Someone may have noticed that there hadn’t been a MusicMonday post in a while. In the last two weeks I’ve been quite busy with moving (another place in Berlin – Mitte), traveling (Barcelona and Hamburg), working and also going to quite a few concerts or should I say “live music shows”.
Something that three of the shows I saw this month had in common was that the emphasis seemed to be possibly less on the actual music and instead more on the performance: on the acting, the dancing, the art direction and the costumes – or the lack of costumes.
 Janusz Popolski at Knust (Hamburg)

This past weekend in Hamburg, my old school friends Frauke, Cordula H. and I happened to get three last-minute tickets to the sold-out show of the absolutely non-pc Der Familie Popolski, a supposedly Polish family band that claims that they are responsible for the majority of pop songs – songs which allegedly had been stolen from them and re-arranged. In other words: you could imagine this as a farcical version of a band like Nouvelle Vague (Bossa Nova versions of 80s wave songs sung by female French singers) – except for the Polish accents, the Polka beats, the overdrawn costumes and all the “vood-ka” drinking.

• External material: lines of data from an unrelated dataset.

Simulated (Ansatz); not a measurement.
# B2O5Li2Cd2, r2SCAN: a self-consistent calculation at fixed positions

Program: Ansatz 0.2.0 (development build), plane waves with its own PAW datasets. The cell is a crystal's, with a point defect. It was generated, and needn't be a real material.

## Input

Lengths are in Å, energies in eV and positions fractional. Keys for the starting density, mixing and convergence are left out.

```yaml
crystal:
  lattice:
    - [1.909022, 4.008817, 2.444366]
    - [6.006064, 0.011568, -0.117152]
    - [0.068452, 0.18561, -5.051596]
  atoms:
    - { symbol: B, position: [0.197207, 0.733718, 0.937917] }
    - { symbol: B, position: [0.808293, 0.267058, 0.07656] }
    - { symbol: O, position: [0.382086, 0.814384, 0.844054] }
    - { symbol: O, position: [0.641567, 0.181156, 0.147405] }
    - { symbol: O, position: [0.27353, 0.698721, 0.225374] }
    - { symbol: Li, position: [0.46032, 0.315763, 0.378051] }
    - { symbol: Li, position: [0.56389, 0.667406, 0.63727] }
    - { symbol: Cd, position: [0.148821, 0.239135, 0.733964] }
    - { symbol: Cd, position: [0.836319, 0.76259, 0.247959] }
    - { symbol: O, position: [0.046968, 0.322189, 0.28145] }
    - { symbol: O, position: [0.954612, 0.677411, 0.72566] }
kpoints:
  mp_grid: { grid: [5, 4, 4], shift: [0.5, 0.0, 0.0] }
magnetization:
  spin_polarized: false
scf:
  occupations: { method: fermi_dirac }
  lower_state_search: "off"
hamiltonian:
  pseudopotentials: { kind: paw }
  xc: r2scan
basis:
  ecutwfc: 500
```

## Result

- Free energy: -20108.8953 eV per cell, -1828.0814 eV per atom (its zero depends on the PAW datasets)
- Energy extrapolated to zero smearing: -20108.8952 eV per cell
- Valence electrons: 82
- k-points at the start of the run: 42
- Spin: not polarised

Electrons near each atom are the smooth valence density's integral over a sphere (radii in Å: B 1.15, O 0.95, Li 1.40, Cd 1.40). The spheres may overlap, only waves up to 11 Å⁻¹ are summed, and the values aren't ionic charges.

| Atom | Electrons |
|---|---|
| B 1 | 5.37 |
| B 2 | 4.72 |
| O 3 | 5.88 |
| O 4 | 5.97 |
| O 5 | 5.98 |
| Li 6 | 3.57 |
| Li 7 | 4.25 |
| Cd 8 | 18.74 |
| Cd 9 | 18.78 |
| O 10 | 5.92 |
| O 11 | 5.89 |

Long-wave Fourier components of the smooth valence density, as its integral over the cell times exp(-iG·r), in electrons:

Fun times, although in this case to me the banter and the slide shows were definitely the most entertaining part of the show, which might explain why they’ve had a popular Internet show and quite some success on German TV – but may not be up very high in the music charts.

The first episode from Der Popolski Internetzshow:
“Sexy Bomba” by the Popolskis on Ina’s Nacht:
The previous weekend, I had booked my flight from Barcelona in time so that I could be back in Berlin to witness Bonaparte do their “Circus Show”. In Germany, Berlin-based band Bonaparte (headed by Swiss singer Tobias Jundt) has become quite the media darling. And if you ask me, rightfully so. Their music is very catchy and great for dancing and yelling along: “Do you want to party with the Bonaparte?”
Bonaparte at Astra (Berlin)

But they are probably just as well known for the non-musical performers on stage (who disappointingly to me didn’t actually do anything resembling a circus performance – but instead acted and danced their way through songs), a very inventive mix of changing costumes (the famous fluffy cat-eared hat, the horse head, the plastic wrap, etc. – all of which reminded of a ragtag fleabag circus troupe, a high school theater group or, of course, a gang of somewhat burned-out Burning Man enthusiasts)… and eventually the full-nudity of a few of the performers.

Still my favorite in the mix was the fully staged, choreographed and art-directed show “Peaches Does Herself”, which celebrated the 10th anniversary of the first album (“Teaches by Peaches”) by Canadian-born, Berlin-based electronic music artist and DJ Peaches.

Peaches sings in the operating table
(the green lights functioned as musical instruments played by performers)

The show tells a comprehensive story of a woman going through a sex change and looking for love – all through the use of various songs by Peaches and very effectively staged with great attention to detail, well-designed costumes and sets and choreographed and performed by talented dancers and actors with humor and sass. It became obvious that this was a production by gifted and hard-working people. Of course, I can’t ignore the fact that the themes of many songs and the show might be upsetting to some (although apparently not to Peaches’ parents who came on stage in the end and even hollered lyrics into the mic, which was such an endearing moment) – and that there is quite extensive nudity. 

Here is a NSFW clip of a scene that features the nude and quite stunning Hermaphrodite (or transsexual) – who seemed to be both a perfect-looking man and a perfect-looking woman and a talented ballet dancer. The clip also features Peaches in her not-so perfect looking Hermaphrodite outfit and another gender-bending performer.
Official video for “Talk To Me” by Peaches (one of the more “general audience appropriate” songs):
I’ve enjoyed each of these quite varying and entertaining performances. But my heart also beats for the straight-up “we’re going to give our best to just play the songs you’ve been waiting for” of Tocotronic, the fourth act I saw recently. (Although they didn’t play one of my old time favorites “Wir sind hier nicht in Seattle, Dirk”)

Tocotronic at Columbiahalle, Berlin

The chance to see South African Die Antwoord I skipped out on. It’s not quite my thing. My friend Elke however confirmed that I missed (one of?) the best show ever.
This week I’m looking forward to a probably performance-heavy M.I.A. (if I still manage to get a ticket) and probably more music-heavy Interpol (I still have an extra ticket for sale…).